Because there are some parts of starting up a small business that aren't like a fairy tale at all. Five days later, all the coffee shops called up to say, "Where are our scones? Where are our cookies? Our customers are crying for their cookies." So Amy got up and strapped her little baby to her back and started up her little mixer. Her little girl, popularly known as G-Bug, her little girl's first phrase would be, "Momma bakes."

Time passed. Soon Amy and Bramblewood Cottage got a commercial kitchen, and soon she was selling her cookies at the downtown Minneapolis Farmers' Market on Thursdays, and at the St. Paul Farmers' Market on weekends. She came up with all sorts of creative new flavors for her shortbread cookies, like lavender-ginger, rosemary, and orange-chocolate chip. Her Bramblewood Cottage shortbread began to get picked up by the most prestigious markets in the Twin Cities, in places like Surdyk's Cheese Shop, Cooks of Crocus Hill, and the Bibelot Shops. It all looked very rosy. Soon she was even sold in the large Kowalski's Market, where they don't order merely five or six packages of cookies at a time, but whole entire cases.

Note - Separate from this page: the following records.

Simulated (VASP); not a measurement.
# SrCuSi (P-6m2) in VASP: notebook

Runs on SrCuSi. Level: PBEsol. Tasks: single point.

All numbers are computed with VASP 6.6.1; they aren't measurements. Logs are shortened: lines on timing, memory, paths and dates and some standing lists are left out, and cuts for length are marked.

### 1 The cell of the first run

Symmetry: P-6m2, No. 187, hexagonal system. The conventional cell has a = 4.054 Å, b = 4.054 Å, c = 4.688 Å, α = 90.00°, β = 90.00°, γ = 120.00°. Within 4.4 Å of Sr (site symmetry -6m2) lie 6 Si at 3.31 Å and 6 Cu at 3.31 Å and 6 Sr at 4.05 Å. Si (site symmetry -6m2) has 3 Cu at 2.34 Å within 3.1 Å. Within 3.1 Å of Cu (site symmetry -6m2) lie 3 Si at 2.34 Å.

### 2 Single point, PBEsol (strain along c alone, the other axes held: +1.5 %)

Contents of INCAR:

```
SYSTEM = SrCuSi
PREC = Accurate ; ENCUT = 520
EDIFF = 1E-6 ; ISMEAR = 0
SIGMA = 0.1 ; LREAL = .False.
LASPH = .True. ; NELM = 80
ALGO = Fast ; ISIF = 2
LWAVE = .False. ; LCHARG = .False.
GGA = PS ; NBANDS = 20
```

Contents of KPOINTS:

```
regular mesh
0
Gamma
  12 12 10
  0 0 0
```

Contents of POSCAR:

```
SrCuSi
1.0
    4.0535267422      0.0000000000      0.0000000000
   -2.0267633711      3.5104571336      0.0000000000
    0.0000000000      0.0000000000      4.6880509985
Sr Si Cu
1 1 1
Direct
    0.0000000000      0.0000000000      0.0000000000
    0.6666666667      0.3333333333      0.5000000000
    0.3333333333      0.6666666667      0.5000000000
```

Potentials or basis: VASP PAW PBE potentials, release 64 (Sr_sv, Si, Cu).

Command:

Suddenly: Kablooey! Life got to looking a whole lot less like a fairy tale. With all the pressures of a new business and young family, Amy and her husband were headed for a divorce. And, just as divorces always do, this divorce created all sorts of cash-flow troubles. Amy had to give up her commercial kitchen. She took a job teaching. She didn't have any time to bake, or drive her cookies around, or anything. Bramblewood Cottage, the shortbread cookies, the scones, the dream, the legacy of Nana Kirk, the everything, appeared to be dead.